Thursday, 10 November 2016

Donald Trump. The House Of Morgan Speaks

You'd be wise to take HEED. The Guardian has the story.

Read Below :

Investors large and small will be relieved that Wall Street hasn’t crashed since Donald Trump pulled off one of the most surprising election results of the age.

But obviously the market reaction plays second fiddle to the wider consequences of America’s choice -- as the protests in New York, Chicago, Boston etc overnight show.

Stephanie Flanders of JP Morgan says Trump needs to pass three tests, as the world watches him closely.

The first will be for him to build a strong cabinet, with respected figures in key posts of Treasury Secretary and Secretary of State. Second, he needs to continue to give voice to the calmer, more gracious version of himself that was on display in his election night acceptance speech.

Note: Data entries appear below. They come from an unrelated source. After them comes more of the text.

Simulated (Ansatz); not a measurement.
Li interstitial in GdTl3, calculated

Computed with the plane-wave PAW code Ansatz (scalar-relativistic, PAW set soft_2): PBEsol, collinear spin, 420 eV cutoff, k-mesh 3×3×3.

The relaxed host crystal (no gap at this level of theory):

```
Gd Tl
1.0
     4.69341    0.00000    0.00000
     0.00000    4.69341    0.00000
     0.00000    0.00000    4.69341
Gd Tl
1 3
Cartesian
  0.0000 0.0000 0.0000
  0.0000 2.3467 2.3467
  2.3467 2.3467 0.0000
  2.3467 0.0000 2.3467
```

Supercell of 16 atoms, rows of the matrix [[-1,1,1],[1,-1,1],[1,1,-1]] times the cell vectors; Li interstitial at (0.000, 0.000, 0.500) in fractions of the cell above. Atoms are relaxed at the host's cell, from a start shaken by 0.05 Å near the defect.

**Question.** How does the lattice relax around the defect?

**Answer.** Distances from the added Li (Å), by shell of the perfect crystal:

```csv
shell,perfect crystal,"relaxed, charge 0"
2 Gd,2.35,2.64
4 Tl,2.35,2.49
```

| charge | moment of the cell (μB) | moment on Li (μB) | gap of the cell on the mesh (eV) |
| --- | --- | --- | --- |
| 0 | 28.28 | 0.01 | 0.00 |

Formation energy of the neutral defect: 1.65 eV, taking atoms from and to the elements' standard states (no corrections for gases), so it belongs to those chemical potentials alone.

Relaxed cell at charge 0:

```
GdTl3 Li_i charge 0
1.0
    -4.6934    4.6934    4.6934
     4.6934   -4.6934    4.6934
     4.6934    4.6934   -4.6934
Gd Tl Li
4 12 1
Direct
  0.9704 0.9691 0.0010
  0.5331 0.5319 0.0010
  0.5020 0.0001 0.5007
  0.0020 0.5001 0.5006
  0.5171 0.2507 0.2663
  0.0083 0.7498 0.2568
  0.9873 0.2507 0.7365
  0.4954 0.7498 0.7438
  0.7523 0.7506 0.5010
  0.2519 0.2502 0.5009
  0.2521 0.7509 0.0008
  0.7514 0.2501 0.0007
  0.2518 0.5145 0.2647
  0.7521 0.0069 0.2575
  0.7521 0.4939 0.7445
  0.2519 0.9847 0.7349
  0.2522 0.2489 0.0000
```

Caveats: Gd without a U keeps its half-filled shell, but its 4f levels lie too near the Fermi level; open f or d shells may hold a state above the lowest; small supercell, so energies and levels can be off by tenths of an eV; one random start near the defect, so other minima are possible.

No-one should expect him to repudiate everything he said in the campaign about open borders and trade deals such as the Trans Pacific Partnership Agreement. But the third test for the President-Elect will be to demonstrate that he does not plan to tear up the parts of the Washington establishment that are actually working quite well – notably, the US Federal Reserve.


Flanders points out that Trump’s economic plans will have major implications for the global economy:

The combination of looser fiscal policy and increased uncertainty over globalisation would be likely to mean a stronger dollar and potentially higher US inflation and higher interest rates. That is not a hugely helpful combination for the rest of the global economy, especially emerging markets. But that, too, is uncertain and could take time to materialise. In the meantime, my colleagues and I are not predicting a radically different path for the US economyfollowing this result - or for US interest rates.